Judge: TV can live-stream coverage of Provo murder trial
Courts » Judge clears way for cameras to record 6-week trial of Pleasant Grove doctor.
By Marissa Lang
| The Salt Lake Tribune
First Published Sep 30 2013 11:09 am
Last Updated Sep 30 2013 10:09 pm
Provo • A Utah doctor accused of killing his wife in 2007 so he could continue an extramarital affair will be tried before a judge, a jury and a national television audience.
Thanks to a judge’s ruling Monday in 4th District Court, the six-week murder trial of Martin MacNeill will likely become the first criminal court proceeding to be live broadcast ever in Utah history.
Cameras positioned in the courtroom will be allowed to roll from opening statements to closing arguments in the six-week trial of MacNeill, whose story has grabbed national headlines for years — even before murder and obstructing justice charges were filed against him in 2012.
If convicted, MacNeill could spend the rest of his life in prison.
Although no network has officially applied to cover the trial, representatives from CNN and ABC News sat in the courtroom Monday as prosecutors and defense attorneys argued over final motions and trial procedures.
Prosecutors, who led the charge in attempting to ban television cameras from the entire trial, argued that live streaming court proceedings would upend the legal process, intimidate jurors and endanger key witnesses.
"A national news outlet ran a story or a piece on this case and a relative contacted one of our witnesses to say, ‘Hey that case you may testify at might be on CourtTV or CNN or something,’ " prosecutor Chad Grunander said. "This man, who is an inmate at a federal prison, is afraid of being branded a snitch. He told us he’d be a dead man on the inside if his testimony is known. ... That would absolutely jeopardize the state’s case."
The judge disagreed.
Judge Derek Pullan made one concession to prosecutors: He ordered that the two witnesses who prosecutors said would face retaliation for their testimony — federal inmates who feared being branded "snitches" inside prison walls — be kept out of all photography and video of the case, and be referred to only as "federal inmate number one" and "federal inmate number two."
The audio of their testimony will be allowed to be broadcast.
"I’m not persuaded that a wholesale prohibition of electronic coverage is warranted," Pullan said. "There is significant public interest in this case."
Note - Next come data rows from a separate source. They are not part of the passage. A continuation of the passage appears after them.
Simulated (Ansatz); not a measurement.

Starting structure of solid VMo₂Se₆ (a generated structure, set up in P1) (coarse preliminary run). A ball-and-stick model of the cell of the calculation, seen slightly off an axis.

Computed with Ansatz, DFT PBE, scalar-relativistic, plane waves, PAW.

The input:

Video recording is a relatively new concept for Utah courts. A rule banning the use of recording equipment and personal electronic devices — laptops, smartphones, tablets and so on — was overturned last year.
"Heretofore in the state of Utah we have gotten along just fine without [television cameras in court]," Grunander said. "Banning cameras is a measured response. I’m not asking for all media to be banned."
Salt Lake City attorney and media law expert Jeff Hunt, who represented CNN at the hearing Monday, told the judge this conversation is the first of many to make their way into Utah courtrooms.
"This is a new world. And we have to find a way to live with those cameras that also allows justice to be done," Hunt said. "Just because you allow a camera in here doesn’t mean it’s all fair game — a courtroom is still a highly controlled environment."
The new rule, which assumes that these devices are allowed unless explicitly banned by a judge, went into effect April 1.
Only 14 states continue to ban television news cameras at trial court proceedings. Utah has joined 19 other states in allowing video and audio recordings of both civil and criminal cases at the trial level.
Prosecutors and MacNeill’s attorneys fought over a seven motions Monday, including whether to disqualify certain witnesses and testimony from the former doctor’s upcoming trial.
MacNeill is scheduled to face a jury in mid-October.